In addition, five giant banks control Wall Street, three cable companies control broadband, and Big Oil has the power to raise gas prices at the pump far higher than the costs of crude, he insisted. “All are raising prices and increasing profits because they can.”

Price Controls, Profit Recession

Reich called on the Biden administration and Congress to take direct action against “profit-price inflation” rather than allowing the Fed to raise interest rates and put the inflationary burden on the average American people.

He called for enforcing “bold antitrust” standards, saying that even the credible threat of such enforcement can force corporations to not raise prices above their costs.

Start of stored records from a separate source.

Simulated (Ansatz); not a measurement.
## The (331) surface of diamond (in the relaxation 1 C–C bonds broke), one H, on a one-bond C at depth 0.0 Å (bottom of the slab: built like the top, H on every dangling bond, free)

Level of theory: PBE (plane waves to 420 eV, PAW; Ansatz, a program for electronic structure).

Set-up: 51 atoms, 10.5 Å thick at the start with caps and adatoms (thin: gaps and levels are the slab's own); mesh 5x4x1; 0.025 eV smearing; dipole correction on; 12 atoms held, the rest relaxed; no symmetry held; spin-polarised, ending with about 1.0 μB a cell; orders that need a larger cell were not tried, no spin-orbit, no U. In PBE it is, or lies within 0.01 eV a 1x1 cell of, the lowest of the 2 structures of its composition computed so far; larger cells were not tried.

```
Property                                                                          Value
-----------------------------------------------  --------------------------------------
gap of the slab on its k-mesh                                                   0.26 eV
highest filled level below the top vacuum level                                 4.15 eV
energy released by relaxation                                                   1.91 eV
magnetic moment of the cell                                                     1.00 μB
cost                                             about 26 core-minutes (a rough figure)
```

Reich also suggested implementing a tax on windfall profits, a temporary tax on price increases that exceed the Producers Price Index (PPI) cost of producing consumer products.

The ideas put forward by Reich are not something new, and have been opposed by other experts. In an interview with Wharton Business Daily, Wharton marketing professor Z. John Zhang, for example, stated that corporations have become a convenient scapegoat for inflation.

“I think that firms are actually doing exactly what they’re supposed to do. Where you could raise prices, you raise prices to make more money to invest for more production. That’s what we want the firms to do,” Zhang said.

Forcing companies to “stay put” with their prices can lead to shortages, he warned. In such a situation, consumers will start to hoard products, which will create “even more shortages.”

In an interview on the Wealthion program in July, MacroMavens founder and economist Stephanie Pomboy pointed out that a measure she relies on as a proxy for corporate margins has crashed to lows not seen since the mid-1970s.

“It’s not only forecasting a profit recession, it’s forecasting the worst profit recession in 50 years,” she said. Pomboy predicted that Wall Street earnings forecasts will likely face sharp downward revisions and put more pressure on the equity markets.